In this short clip, just over two minutes long, from Al-Jazeera, posted two years ago in 2016, Tariq Bezley reports on the first test flight by the Indian Space Agency of their space shuttle. The shuttle was launched into space on top of a rocket fired from India’s launch facility north of Chenai. The craft separated from the rocket at an altitude of 70 km and re-entered the Earth’s atmosphere, which heated it up to 2,000 degrees.

A female scientist speaking for the Observer Research Foundation, Rajeswari P Rajagopalan talks on the video about how it was necessary to test the shuttle’s heat shield.

Besley states that so far only the US, USSR, Japan and Europe have launched reusable shuttles. He states that NASA’s Space Shuttle flew 135 missions in 30 years before it was finally decommissioned. It has been replaced by the US air forces X-37B test vehicle. This unmanned vehicle was on its third mission, and had been up there for a year. However, the secrecy surrounding its missions have provoked speculation that it is a spy satellite, or is being tested to deliver weapons from space.

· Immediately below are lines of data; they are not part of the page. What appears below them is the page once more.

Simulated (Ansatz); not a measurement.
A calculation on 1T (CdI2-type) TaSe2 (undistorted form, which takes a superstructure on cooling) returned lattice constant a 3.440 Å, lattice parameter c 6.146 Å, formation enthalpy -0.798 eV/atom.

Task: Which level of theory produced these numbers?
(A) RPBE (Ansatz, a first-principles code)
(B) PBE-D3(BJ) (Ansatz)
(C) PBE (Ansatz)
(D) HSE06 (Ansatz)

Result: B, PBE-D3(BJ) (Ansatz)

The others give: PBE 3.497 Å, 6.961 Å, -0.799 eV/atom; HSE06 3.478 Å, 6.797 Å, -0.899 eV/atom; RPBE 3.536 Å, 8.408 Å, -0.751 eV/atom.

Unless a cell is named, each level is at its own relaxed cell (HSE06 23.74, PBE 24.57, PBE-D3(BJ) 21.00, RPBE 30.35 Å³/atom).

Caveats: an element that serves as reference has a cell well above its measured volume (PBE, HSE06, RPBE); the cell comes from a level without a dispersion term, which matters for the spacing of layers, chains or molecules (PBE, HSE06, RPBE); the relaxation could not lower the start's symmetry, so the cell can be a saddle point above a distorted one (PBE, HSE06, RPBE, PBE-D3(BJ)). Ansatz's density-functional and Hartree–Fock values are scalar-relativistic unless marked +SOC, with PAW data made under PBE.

He then goes on to discuss the Dreamchaser, the spaceplane being developed by the private Sierra Nevada firm to service the International Space Station. Its first flight is planned for 2019. India’s space shuttle is in a much earlier stage of development, and it’s estimated that it’ll be 10 or 15 years before it is ready to fly.

Besley also discusses how India successfully put a spacecraft in orbit around Mars in 2014, becoming the first Asian nation to do so.

Rajagopan states that China has flourishing military space programme, which is a direct challenge to India, and India has to respond if it is not to be left lagging behind.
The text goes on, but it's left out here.